[PATCH v2] drm/xe: Use fault injection infrastructure to find issues at probe time
Rodrigo Vivi
rodrigo.vivi at intel.com
Thu Sep 26 18:43:23 UTC 2024
On Tue, Sep 24, 2024 at 02:58:43PM +0200, Francois Dugast wrote:
> On Mon, Sep 23, 2024 at 02:05:01PM -0400, Rodrigo Vivi wrote:
> > On Fri, Sep 20, 2024 at 03:18:34PM +0200, Francois Dugast wrote:
> > > The kernel fault injection infrastructure is used to test proper error
> > > handling during probe. In particular, ALLOW_ERROR_INJECTION() is added
> > > directly to functions which fullfill the injectable functions
> > > requirements:
> > > fault-injection.html#requirements-for-the-error-injectable-functions
> >
> > Okay, I read this. This was my biggest initial question here...
> >
> > >
> > > Otherwise a helper function is added and called in the beginning of the
> > > function where the fault is to be injected.
> > >
> > > The return code of the functions using ALLOW_ERROR_INJECTION() can be
> > > conditionnally modified at runtime by tuning some debugfs entries. This
> > > requires CONFIG_FUNCTION_ERROR_INJECTION (among others).
> > >
> > > One way to use fault injection at probe time by making each of those
> > > functions fail one at a time is:
> > >
> > > FAILTYPE=fail_function
> > > DEVICE="0000:00:08.0" # depends on the system
> > > ERRNO=-12 # -ENOMEM, can depend on the function
> > >
> > > echo N > /sys/kernel/debug/$FAILTYPE/task-filter
> > > echo 100 > /sys/kernel/debug/$FAILTYPE/probability
> > > echo 0 > /sys/kernel/debug/$FAILTYPE/interval
> > > echo -1 > /sys/kernel/debug/$FAILTYPE/times
> > > echo 0 > /sys/kernel/debug/$FAILTYPE/space
> > > echo 1 > /sys/kernel/debug/$FAILTYPE/verbose
> > >
> > > modprobe xe
> > > echo $DEVICE > /sys/bus/pci/drivers/xe/unbind
> > >
> > > grep -oP "^.* \[xe\]" /sys/kernel/debug/$FAILTYPE/injectable | \
> > > cut -d ' ' -f 1 | while read -r FUNCTION ; do
> > > echo "Injecting fault in $FUNCTION"

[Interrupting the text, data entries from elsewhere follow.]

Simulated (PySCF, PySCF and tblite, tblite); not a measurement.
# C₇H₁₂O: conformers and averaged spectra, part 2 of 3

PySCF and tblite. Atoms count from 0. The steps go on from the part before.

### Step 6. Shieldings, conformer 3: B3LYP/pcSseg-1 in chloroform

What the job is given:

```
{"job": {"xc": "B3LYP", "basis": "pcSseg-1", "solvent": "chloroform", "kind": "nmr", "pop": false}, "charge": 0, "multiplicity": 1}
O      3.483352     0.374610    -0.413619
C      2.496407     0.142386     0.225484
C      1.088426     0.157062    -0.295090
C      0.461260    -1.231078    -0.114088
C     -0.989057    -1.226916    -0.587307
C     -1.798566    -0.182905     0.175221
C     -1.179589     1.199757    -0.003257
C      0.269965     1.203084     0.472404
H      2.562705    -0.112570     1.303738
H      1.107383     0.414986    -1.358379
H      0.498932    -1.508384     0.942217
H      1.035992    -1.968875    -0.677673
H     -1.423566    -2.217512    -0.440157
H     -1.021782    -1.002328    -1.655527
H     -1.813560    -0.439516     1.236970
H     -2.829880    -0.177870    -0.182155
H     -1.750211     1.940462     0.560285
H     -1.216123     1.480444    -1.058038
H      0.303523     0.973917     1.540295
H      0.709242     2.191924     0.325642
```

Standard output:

> > > echo "" > /sys/kernel/debug/$FAILTYPE/inject
> > > echo $FUNCTION > /sys/kernel/debug/$FAILTYPE/inject
> > > printf %#x $ERRNO > /sys/kernel/debug/$FAILTYPE/$FUNCTION/retval
> > > echo $DEVICE > /sys/bus/pci/drivers/xe/bind
> > > done
> > >
> > > rmmod xe
> > >
> > > It will also be integrated into IGT for systematic execution by CI.
> > >
> > > Signed-off-by: Francois Dugast <francois.dugast at intel.com>
> > > Cc: Lucas De Marchi <lucas.demarchi at intel.com>
> > > Cc: Matthew Brost <matthew.brost at intel.com>
> > > Cc: Rodrigo Vivi <rodrigo.vivi at intel.com>
> > > Cc: Michal Wajdeczko <michal.wajdeczko at intel.com>
> > > ---
> > > drivers/gpu/drm/xe/xe_device.c | 12 ++++++++++++
> > > drivers/gpu/drm/xe/xe_ggtt.c | 2 ++
> > > drivers/gpu/drm/xe/xe_guc_ads.c | 13 +++++++++++++
> > > drivers/gpu/drm/xe/xe_guc_ct.c | 11 +++++++++++
> > > drivers/gpu/drm/xe/xe_guc_log.c | 13 +++++++++++++
> > > drivers/gpu/drm/xe/xe_guc_relay.c | 11 +++++++++++
> > > drivers/gpu/drm/xe/xe_pm.c | 11 +++++++++++
> > > drivers/gpu/drm/xe/xe_sriov.c | 15 ++++++++++++++-
> > > drivers/gpu/drm/xe/xe_tile.c | 12 ++++++++++++
> > > drivers/gpu/drm/xe/xe_uc_fw.c | 11 +++++++++++
> > > drivers/gpu/drm/xe/xe_wa.c | 12 ++++++++++++
> > > drivers/gpu/drm/xe/xe_wopcm.c | 3 +++
> > > 12 files changed, 125 insertions(+), 1 deletion(-)
> > >
> > > diff --git a/drivers/gpu/drm/xe/xe_device.c b/drivers/gpu/drm/xe/xe_device.c
> > > index cb5a9fd820cf..d26352ecf75e 100644
> > > --- a/drivers/gpu/drm/xe/xe_device.c
> > > +++ b/drivers/gpu/drm/xe/xe_device.c
> > > @@ -6,6 +6,7 @@
> > > #include "xe_device.h"
> > >
> > > #include <linux/delay.h>
> > > +#include <linux/fault-inject.h>
> > > #include <linux/units.h>
> > >
> > > #include <drm/drm_aperture.h>
> > > @@ -300,12 +301,22 @@ static void xe_device_destroy(struct drm_device *dev, void *dummy)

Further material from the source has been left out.